Alberta RCMP lay additional charges against two people in Coutts border blockade

RCMP have laid additional charges related to the almost three-week protest at the Coutts border crossing in southern Alberta.

Joanne Person, who is 62 and from Coutts, had already been charged with mischief and possession of a weapon. She now faces an additional count of dangerous operation of a motor vehicle.

A pickup truck drove through the blockade on Feb. 1 and headed toward oncoming traffic before becoming part of a head-on collision.


Related article: Trucker protest thins out but remains in place at southern Alberta border crossing


Mounties have also charged James Edward Sowery, 36 and from Flagstaff County, with assault with a weapon and dangerous operation of a motor vehicle after a large commercial vehicle drove at officers who had to run out of the way to avoid being hit.

Person and Sowery are to appear in court on March 28.

The new charges follow previous charges against 13 people after police found a cache of long guns, handguns, body armour, large amounts of ammunition and high-capacity magazines in three trailers on Feb. 14.

Police said the threat was “very serious” and the group was willing to use force if the blockade was disrupted.

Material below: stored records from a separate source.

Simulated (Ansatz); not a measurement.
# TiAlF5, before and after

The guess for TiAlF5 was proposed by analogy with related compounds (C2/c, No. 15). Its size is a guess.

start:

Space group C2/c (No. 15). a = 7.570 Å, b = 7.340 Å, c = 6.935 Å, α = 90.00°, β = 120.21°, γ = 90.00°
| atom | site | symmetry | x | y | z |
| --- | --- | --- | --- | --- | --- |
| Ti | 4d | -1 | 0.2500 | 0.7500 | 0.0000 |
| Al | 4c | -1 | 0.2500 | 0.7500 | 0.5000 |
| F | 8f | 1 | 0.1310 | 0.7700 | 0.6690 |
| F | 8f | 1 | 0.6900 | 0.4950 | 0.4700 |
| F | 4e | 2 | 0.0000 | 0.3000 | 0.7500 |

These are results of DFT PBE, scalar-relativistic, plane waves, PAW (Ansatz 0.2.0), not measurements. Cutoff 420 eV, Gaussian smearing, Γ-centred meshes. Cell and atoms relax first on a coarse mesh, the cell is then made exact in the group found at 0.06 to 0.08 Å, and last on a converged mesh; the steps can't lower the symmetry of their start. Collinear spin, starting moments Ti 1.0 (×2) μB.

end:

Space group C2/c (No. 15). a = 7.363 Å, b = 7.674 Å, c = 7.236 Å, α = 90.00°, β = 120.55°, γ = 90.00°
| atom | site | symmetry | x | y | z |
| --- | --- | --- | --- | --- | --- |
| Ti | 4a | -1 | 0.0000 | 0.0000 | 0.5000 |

WATCH: Premier Jason Kenney says the RCMP will remove the Coutts border blockade after police arrested 11 people and seized 13 long guns

Outside court Tuesday, about 20 people gathered in support of the accused who are still in custody and others who had been charged. Some were waving Canadian flags while others carried signs that read “Drop the charges,” “Scapegoat tactics are an abuse of the law” and “Truckers exposed Ottawa’s tyranny.”

Tony Hall, who found the group We the People YQL, decried “this effort to criminalize the Coutts 13 and treat them as terrorists and people who are so reprehensible.”

“It’s really ruthless the way the effort is to build up this image.”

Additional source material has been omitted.